Features:
- Serial Interface (SPI): Allows communication with microcontrollers using just three wires.
- Common-Cathode Support: Drives 7-segment displays, bar-graphs, or individual LEDs.
- On-chip BCD Code-B Decoder simplifies numeric display control.
- 8x8 Static RAM: Stores the data for each digit/segment.
- Scan Limit Register: Displays 1 to 8 digits.
- Current Control: Set segment current with a single external resistor.
- Low-Power Shutdown Mode: Reduces current draw to 150μA.
- Brightness Control: Both analog and digital options.

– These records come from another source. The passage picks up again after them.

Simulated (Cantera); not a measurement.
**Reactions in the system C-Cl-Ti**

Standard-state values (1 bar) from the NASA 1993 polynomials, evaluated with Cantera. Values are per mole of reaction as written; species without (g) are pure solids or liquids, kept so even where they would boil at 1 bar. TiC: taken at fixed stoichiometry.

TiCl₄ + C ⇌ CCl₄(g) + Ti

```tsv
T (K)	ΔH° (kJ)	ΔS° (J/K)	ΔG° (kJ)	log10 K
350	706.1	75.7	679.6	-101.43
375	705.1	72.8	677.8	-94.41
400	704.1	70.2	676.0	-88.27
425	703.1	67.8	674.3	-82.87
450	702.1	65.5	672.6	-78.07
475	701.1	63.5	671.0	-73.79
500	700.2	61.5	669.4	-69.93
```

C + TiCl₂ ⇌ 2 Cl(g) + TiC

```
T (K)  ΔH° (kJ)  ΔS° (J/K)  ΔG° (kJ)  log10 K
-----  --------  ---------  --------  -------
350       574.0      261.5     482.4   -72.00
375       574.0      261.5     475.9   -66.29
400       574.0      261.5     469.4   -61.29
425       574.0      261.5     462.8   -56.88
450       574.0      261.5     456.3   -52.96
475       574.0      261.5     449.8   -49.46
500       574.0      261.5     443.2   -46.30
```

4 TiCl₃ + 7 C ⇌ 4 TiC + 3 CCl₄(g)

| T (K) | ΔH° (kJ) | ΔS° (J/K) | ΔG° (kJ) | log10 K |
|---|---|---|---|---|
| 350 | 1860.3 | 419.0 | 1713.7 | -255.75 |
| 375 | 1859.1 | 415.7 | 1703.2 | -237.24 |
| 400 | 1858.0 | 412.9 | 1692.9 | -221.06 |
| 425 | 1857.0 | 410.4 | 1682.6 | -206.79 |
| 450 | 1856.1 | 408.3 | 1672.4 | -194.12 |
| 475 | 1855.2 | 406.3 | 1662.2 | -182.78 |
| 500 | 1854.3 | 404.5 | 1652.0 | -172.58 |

- Test Mode: Forces all LEDs ON for debugging.
Technical Specifications:
- Supply Voltage: 4V to 5.5V
- Max Output Current: 40mA per segment
- Max SPI Clock Frequency: 10MHz
- Shutdown Mode Current: 150μA
- Package: DIP-24
Principle of Work:
The MAX7219 uses a multiplexing method to scan and light up each digit or LED segment rapidly, giving the illusion of a continuous display. It receives data via the SPI interface and stores it in internal RAM, allowing individual digits to be addressed and updated. Brightness can be adjusted with digital commands or by changing the external resistor value on the ISET pin.
Pinout:
- V+: Power Supply (4V–5.5V)
- GND: Ground
- DIN: Serial Data Input
- CS (LOAD): Chip Select
- CLK: Serial Clock
- DOUT: Serial Data Output (for cascading)
- DIG0–DIG7: Digit (common cathode) outputs
- SEG A–G, DP: Segment driver outputs
- ISET: Segment current setting (via external resistor)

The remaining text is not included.